Re: Negotiating compression

Eliot,

On May 28, 2014, at 8:38 AM, Eliot Lear <lear@cisco.com> wrote:
> Hi Michael,
> 
> Are the printers ones whose implementation you control?

Just indirectly through the standards I and others write.

> Also, do you have some reason to believe that they will ever go to HTTP/2?

We have been pushing hard to get TLS support in all printers, and since TLS connections have a high overhead (both for bringing the connection up and maintaining state) we are all looking at HTTP/2 to provide some savings and potentially some minor performance benefit for these printers.

But on the low end we are *very* interested in adopting HTTP/2 for IPP USB where the number of available interfaces (== number of simultaneous connections that can be supported) is typically only 2.  Right now we are multiplexing access to these interfaces using a network proxy, but that means you can't have more than 2 requests in flight...  HTTP/2 would lift that limitation, but we need to be very careful about what resources we require since the current generation of SoCs used by the vendors can't do much more than they already do (printers are complicated pieces of hardware and the lowest cost SoC is used...)

I'm aware that "we are on our own" for non-network usage of HTTP - that's fine - but I would like to keep our usage as close to the standard as is feasible, otherwise vendors can't use the same HTTP/IPP software stack for USB and network printing.

(and in case you are wondering, yes they do TLS with 16-bit processors, it just works slowly...)

> ...
> Speaking more broadly, and not really addressing Michael, as I've repeatedly said, I think this comes down to applicability of the protocol.  Quite frankly it was not designed to make printing faster or more efficient, and to the best of my knowledge nobody has tested for that case.  This is not a fault of the protocol.  Good engineers constrain their design space.  HTTP/1.1 has suffered from wild success (RFC 5218) and is well beyond its design space.  I see nothing wrong in constraining the design space, so long as what's left is useful to a significant population.

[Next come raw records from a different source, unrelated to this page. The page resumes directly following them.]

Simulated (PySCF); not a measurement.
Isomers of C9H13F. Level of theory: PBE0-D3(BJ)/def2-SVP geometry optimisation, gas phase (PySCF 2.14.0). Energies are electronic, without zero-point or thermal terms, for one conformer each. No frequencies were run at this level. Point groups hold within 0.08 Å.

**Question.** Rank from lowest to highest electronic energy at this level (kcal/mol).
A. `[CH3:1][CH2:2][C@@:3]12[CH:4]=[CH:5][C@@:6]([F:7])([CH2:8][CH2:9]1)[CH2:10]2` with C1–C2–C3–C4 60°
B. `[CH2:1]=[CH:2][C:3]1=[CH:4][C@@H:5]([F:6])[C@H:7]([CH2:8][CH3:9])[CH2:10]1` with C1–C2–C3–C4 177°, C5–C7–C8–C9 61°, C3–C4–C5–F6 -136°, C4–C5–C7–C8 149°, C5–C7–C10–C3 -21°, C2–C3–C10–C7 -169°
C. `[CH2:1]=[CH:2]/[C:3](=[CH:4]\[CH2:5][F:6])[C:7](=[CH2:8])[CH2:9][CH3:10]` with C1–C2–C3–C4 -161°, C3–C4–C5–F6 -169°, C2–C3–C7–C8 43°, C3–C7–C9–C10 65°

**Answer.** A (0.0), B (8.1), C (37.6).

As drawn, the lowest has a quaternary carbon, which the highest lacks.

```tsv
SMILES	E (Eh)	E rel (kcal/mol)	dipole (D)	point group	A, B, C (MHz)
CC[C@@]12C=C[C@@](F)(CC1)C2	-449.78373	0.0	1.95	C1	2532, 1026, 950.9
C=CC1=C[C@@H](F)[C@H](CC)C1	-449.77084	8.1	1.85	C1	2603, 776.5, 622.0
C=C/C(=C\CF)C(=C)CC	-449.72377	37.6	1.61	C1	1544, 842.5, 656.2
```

Frankly, this attitude about printing being outside the design space of HTTP is crap.  IPP is a web service, exactly as envisioned in the original HTTP specs.  Every IPP request is a POST with a message body.  The message body happens to be a binary encoded message (application/ipp) rather than XML or JSON or HTML form data, but it is exactly the same usage as any other web service and compatible with the semantics of HTTP.

The only real difference between IPP and a typical web page load is the sheer volume of data - gigabytes for a raster printer versus megabytes for a typical web page without video (you'll get gigabytes for HD video).

Rather than claiming that HTTP was never designed to support such usage after the fact, perhaps it would be more constructive to accept that HTTP *is* used for things not directly connected to a web browser or web page.  I will also point out that all versions of the HTTP specs going back to RFC 1945 (HTTP/1.0) talk about HTTP being used for more than just web browsers.  Developers didn't just decide to subvert HTTP, *they were given permission and encouraged to use HTTP as a generic communication protocol*.